A Virtual Private Network is an alternative method for securely communicating between computers. A VPN sets up a secured connection in much the same way that WPA does, but with many more required resources.
With a VPN you need a special security system run on a server that encrypts and decrypts traffic. With a VPN server and a firewall that is set up to only allow VPN traffic, you have a very secure system over which to allow a wireless connection. The best setup places your wireless gateway in front of the firewall.
Many of the more sophisticated wireless gateways come with VPN built into them as a capability. You can also create a VPN in software as a service on a server.
For very large networks or networks supporting many connections, a dedicated hardware solution is best because it contains specialized custom ASIC chips to encode/decode traffic quickly.
Windows Server 2003 VPNs
Windows Server 2003 and Windows Small Business Server 2003 come with two different VPNs built into them:
- Point-to-Point Protocol (PPTP) and Layer Two Tunneling Protocol with Internet Protocol security (L2TP/IPSec) connections.
- Authentication Protocol-Transport Level Security (EAP-TLS) authentication.
Setup a Windows Server 2003 VPN is not for the faint of heart. At the minimum, to create a PPTP connection you’ll need to do the following:
- Configure a DHCP service to create a new scope for your VPN.
- Open the Active Directory Users and Computers snap-in on your domain controller and install the Certificate Services component into the certificate authority on your network.
- Create a new group of users for your VPN.
- Configure an IAS server; that is a Windows Server 2003 that is providing RADIUS authentication to remote users.
- Set up remote access policies, authentication methods, and your encryption policy.
- Make sure that an IIS server (Internet Information Server) exists to provide Web and file services to your internal intranet clients.
- Set up a VPN server, which involves creating an appropriate VPN network connection with the right addressing and properties (including RADIUS settings) on a Windows 2003 server.
- Create a DHCP relay agent for your VPN so that incoming and outgoing traffic is directed to the correct server and nowhere else.
And that’s just the server part. Now for the client to connect to a PPTP connection, you’ll need to do the following:
- Add the VPN user account to the local Administrators group.
- Set an alternate IP configuration for a connection.
- Create a new connection and set that connection to the VPN, entering the name and the host’s IP address.
- Connect to the VPN using a dial-up connection-type dialog box.
The L2TP/IPSec-based remote access type of VPN connection relies on established credentials in the form of certificates. To set this up, you must configure certificates on your client and server.
Normally you create this type of VPN when a public key infrastructure, or PKI, exists to provide the appropriate certificates. You would use L2TP/IPSec for high-security infrastructures, and really this type of VPN argues for dedicated IT staff.
Finally, the EAP-TLS remote access VPN also uses a certificate- based authentication method, but usually uses smart cards in place of software certificates. Does this make you want to throw your hands up and surrender?

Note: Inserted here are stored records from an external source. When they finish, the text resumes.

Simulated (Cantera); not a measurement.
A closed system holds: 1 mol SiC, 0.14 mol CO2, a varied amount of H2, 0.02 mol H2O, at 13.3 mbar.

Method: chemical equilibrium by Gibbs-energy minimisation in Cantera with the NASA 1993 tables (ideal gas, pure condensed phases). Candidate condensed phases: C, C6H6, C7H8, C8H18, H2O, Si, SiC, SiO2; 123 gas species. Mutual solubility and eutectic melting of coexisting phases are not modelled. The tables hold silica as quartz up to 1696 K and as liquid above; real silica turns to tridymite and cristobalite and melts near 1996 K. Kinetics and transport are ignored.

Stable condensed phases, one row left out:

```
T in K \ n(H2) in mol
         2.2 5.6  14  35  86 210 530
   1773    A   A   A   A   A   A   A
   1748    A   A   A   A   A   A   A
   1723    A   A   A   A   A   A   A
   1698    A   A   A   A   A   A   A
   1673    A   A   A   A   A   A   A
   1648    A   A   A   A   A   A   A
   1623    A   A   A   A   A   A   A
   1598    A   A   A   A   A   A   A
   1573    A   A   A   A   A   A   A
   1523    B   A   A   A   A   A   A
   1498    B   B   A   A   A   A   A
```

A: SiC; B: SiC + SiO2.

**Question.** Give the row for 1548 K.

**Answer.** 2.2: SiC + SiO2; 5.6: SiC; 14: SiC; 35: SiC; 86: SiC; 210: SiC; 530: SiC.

It isn’t that any of these methods are particularly hard given a recipe, but you have to know more than most people are willing to learn to make them work. Microsoft makes it as easy as it can with a very detailed step-by-step procedure that you can follow.
Numerous shareware and freeware products are out there that allow you to set up your own VPN server, but most aren’t any easier than Windows Server 2003 (albeit free), and at least Microsoft’s service has tech support.
For a small office, it might not be worth the effort to create your own VPN service, and it might be cheaper to subscribe to a service than to buy an appliance. The fact of the matter is that you can subscribe to commercial VPN services that provide a secure network operations center for your traffic to flow through.
The idea is that by having a secure connection from your client to the service’s secure operation center, you are removing the ability of anyone to either sniff your traffic over your WLAN or on your wired LAN where your network traffic is unencrypted and most likely to be hacked.